So, did anyone think to click the link in the title of yesterday's post? If you did, and you watched after school programming on channel 56 in Boston (or pretty much any other UHF station that ran the Banana Splits and Brady Bunch reruns in the afternoon) growing up, you might get a kick out of that link. Do the words "Come back here!" ring a bell? If not, click it anyway, and see what the rest of us experienced. I was feeling goofy, so I just kind of threw it in as an Easter Egg.
Anyway, not much to update, but I still feel like writing for some reason. And who really needs a reason to write, anyway? There's a book called The Artist's Way, by Julia Cameron, that I used to try and follow. I may go back to it at some point, because I liked a lot of the ideas and exercises in it. One of my favorites was the Morning Pages. Every morning, right when you wake up, your write out three pages in a standard size notebook. And that's three pages, both sides. And it doesn't matter what it's about. It could be total gibberish, it could be three pages worth of "I don't know what to write," but you have to fill all three pages. And then you put them away and don't look at them for, say, six months or so. And only you get to see them, they're not for anyone else. It's an exercise in just emptying your brain and unclogging it, for lack of a better phrase. It's supposed to be stream of consciousness. You might come up with something brilliant in there, but that's not really the point. The point is to get your mind working, right at the beginning of your day.
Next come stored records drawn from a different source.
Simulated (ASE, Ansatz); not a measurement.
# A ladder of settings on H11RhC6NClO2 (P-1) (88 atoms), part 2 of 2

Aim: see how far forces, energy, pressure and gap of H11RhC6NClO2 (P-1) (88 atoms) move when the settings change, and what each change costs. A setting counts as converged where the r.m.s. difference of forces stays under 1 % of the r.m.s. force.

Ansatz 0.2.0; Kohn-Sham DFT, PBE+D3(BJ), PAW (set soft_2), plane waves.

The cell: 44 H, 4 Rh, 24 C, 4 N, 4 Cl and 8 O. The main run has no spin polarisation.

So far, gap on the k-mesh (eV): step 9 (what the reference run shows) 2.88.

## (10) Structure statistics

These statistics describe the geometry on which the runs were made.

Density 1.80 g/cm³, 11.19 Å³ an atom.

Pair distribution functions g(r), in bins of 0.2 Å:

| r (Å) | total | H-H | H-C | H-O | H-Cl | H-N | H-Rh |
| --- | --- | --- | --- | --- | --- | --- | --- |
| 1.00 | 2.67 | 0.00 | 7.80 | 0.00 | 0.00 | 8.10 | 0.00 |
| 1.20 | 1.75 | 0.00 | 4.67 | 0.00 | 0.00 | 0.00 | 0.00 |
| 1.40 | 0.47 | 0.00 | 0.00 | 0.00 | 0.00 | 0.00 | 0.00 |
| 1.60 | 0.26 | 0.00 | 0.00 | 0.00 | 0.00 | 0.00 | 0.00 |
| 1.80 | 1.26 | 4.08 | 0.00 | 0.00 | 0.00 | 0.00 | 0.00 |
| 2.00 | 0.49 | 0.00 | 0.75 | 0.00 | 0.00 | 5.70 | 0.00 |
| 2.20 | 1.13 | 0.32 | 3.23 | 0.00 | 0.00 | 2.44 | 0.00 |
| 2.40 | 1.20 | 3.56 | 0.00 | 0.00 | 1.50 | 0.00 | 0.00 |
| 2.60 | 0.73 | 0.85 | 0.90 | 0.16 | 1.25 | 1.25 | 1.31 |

I did those for a long time, and it definitely works. Just the routine of doing it every day gets your mind working creatively. It didn't take the place of any personal journaling I was doing, although some elements of that would no doubt appear in the Morning Pages. I found myself writing more in general, which really helped me build my standup act. And it also reinforced an idea that I'd seen in other books on writing, which is that you can't do the editing in your mind. When you first come up with the idea, you should write down everything you associate with it, no matter how silly or useless it seems to you at the time. Or, to quote Jon Vorhaus in the Comic Toolbox, "Kill your ferocious editor."
You can't let the words get all trapped in your brain, you have to get them out on the page first. Then you can start editing and paring down to what you're really trying to say, and how all of those ideas fit together (or don't, as the case may be). That's the biggest hazard for me in any creative process I try. I let my doubts about what I'm doing act as a gatekeeper in my mind and stall any efforts to get anything out and on the page, or sketch pad, or whatever other medium I'm using. That I now recognize it seems to me to be a good sign, because that means I can elbow that gatekeeper out of the way and just plow forward. It doesn't always work, but it works more than it used to, and that's a good first step.
Have I mentioned lately that I'm enjoying the hell out of this new mandolin? I'm telling you, I think I got my three favorite birthday presents ever this year. Between the mando, the MacBook, and the TARDIS mug, I really can't help but smile when I think about how great the day was. Not just because of the presents, mind you (Although they were definitely awesome. Just saying.). The fact that family and friends were there to celebrate with me, and I got to play music, and have an actual birthday party for the first time in years, made this year's occasion a real bright spot in a very challenging year.
Please exit single-file, in an orderly fashion. Thank you.